A review by chrisbiss
Troika by Alastair Reynolds

4.0

 
Back in June I wrote a little post about alien megastructures in science fiction. It's a subgenre I really enjoy the idea of, and I've been keen to explore more of it (though I haven't made much of an effort to actually do that). Alastair Reynolds still remains my gold standard for this sort of thing, so when I learned about the existence of Troika I knew I was going to have to bump it to the top of my reading list immediately. 

This short novella is everything great about Reynolds' writing distilled down to 100 pages. We've got weird far future tech, "hard" science that's still fun to read for someone with no science background and a head that actively resists maths, complex characters, a plot that spans centuries (or possibly millenia), and a surprising ending. Reynolds is really good at describing alien things in a way that emphasises the weirdness but still grounds them in reality, and that's on full display here. 
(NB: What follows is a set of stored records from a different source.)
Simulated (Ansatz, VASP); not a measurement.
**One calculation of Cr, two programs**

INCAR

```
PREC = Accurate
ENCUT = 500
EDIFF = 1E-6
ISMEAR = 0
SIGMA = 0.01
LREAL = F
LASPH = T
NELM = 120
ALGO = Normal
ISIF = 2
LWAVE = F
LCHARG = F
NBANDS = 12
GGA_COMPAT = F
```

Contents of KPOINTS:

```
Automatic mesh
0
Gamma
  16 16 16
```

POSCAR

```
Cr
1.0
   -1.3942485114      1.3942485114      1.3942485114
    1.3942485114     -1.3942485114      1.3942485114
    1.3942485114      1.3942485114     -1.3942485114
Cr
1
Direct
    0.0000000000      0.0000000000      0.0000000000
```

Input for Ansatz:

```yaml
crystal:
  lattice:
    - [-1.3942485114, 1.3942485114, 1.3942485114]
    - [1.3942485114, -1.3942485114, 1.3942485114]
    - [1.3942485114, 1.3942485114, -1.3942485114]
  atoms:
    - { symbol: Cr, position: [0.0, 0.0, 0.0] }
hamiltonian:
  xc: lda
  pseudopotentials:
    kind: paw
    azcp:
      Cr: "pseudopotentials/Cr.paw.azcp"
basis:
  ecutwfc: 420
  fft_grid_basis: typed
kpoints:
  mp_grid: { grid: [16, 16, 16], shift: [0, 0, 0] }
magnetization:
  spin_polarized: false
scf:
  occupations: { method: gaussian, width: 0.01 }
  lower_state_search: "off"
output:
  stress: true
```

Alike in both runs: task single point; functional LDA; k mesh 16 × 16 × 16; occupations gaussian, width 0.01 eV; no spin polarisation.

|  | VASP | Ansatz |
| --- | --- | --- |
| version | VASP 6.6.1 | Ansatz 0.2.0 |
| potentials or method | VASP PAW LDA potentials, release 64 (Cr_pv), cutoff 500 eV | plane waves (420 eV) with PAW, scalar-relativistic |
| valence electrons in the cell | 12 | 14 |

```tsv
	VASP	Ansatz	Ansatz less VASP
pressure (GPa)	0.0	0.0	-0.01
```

Something I've become increasingly interested in during my Discworld read-through is watching writers try out the same ideas from different angles in subsequent work. Here we see some of the same ideas that he'd used in Pushing Ice a few years earlier, but we also see the seed of some of the stuff that ends up in the Revenger trilogy. The object the protagonists explore - the Matryoshka - bears some resemblence to the baubles from that series, particularly in the idea of the shifting limited time window for accessing them. Without wanting to give any spoilers for either this or Revenger, the ending of that series also seems to echo the end of Troika

This is a really great entry into the megastructures subgenre that I think deserves more attention.